Class of 2006 anyone?
Dear Friend,
Another quick scribble as I’ve got to run back upstairs to the British Insurance Awards for another judging session (we judges work hard, you know!)
The 1st quarter numbers are coming in thick and fast — as is the news from the front after the Japanese renewal season and it looks like the crème brûleé market is developing as predicted.
First the brûlée part — we have a disappearing and dysfunctional retro market, with what little capacity there is left trying to charge silly prices for much reduced coverage. Consequently buyers aren’t buying as much and are choosing to write less and retain more as an alternative.
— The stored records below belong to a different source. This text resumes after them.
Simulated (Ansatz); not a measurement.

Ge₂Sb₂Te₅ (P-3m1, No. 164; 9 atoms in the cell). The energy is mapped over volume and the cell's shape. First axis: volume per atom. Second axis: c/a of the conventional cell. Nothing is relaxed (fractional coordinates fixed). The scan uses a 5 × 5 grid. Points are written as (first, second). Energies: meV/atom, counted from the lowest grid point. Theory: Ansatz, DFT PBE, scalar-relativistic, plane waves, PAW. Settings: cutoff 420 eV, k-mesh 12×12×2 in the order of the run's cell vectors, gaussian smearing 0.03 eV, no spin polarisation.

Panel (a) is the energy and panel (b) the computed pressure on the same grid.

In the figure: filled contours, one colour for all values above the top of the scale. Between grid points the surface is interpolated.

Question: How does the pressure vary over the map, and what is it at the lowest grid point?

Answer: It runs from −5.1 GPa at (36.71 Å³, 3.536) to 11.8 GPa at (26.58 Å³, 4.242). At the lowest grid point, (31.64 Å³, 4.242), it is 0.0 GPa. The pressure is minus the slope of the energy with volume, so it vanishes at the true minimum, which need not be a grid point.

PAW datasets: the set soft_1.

The few players with remaining capacity are doing the old classic of saving it for later in the year and plenty of buyers are bringing purchases forward. Signs have been reported of there having been a knock-on effect in stressed cat risks all over the world, but perhaps it is too soon to say.
What we do know is that for calculated risk takers right now US Cat is where all the money is to be made for the brave soul who sticks his head above the parapet. And you’ve got all the ingredients for success. Risk aversion from incumbents, increased demand from buyers (at a fair price, of course) and an imminent perceived threat in the shape of a dire summer storm forecast — where is Cuthbert Heath when you need him?
Well, out of all the results announcements, Partner Re seemed to be the only firm that hinted it might be tempted to have a go at taking on more of these exposures rather than less — so why not get your broker to give them a call and find out what they have in mind?
But now back to the soft custardy underbelly of our favourite French dessert — here everything is going mushy fast. The most interesting feature of the 1st quarter results is the major uptick in investment returns from rising global bond yields and excellent equity market performance. And what’s more, apart from a blip from Everest, the Katrina, Rita and Wilma reserves seem to be holding rock solid and underlying loss ratios are still benign.
Anyone can see that this means that the worldwide soft market in non stressed cat business is only going to accelerate from here. Compared to this no wonder the Gulf of Mexico is starting to look tempting. There is obviously still room for more players here — it just remains to be seen if any more capital providers will want to play now that bond yields are heading north.
You pays your money and you takes your chances.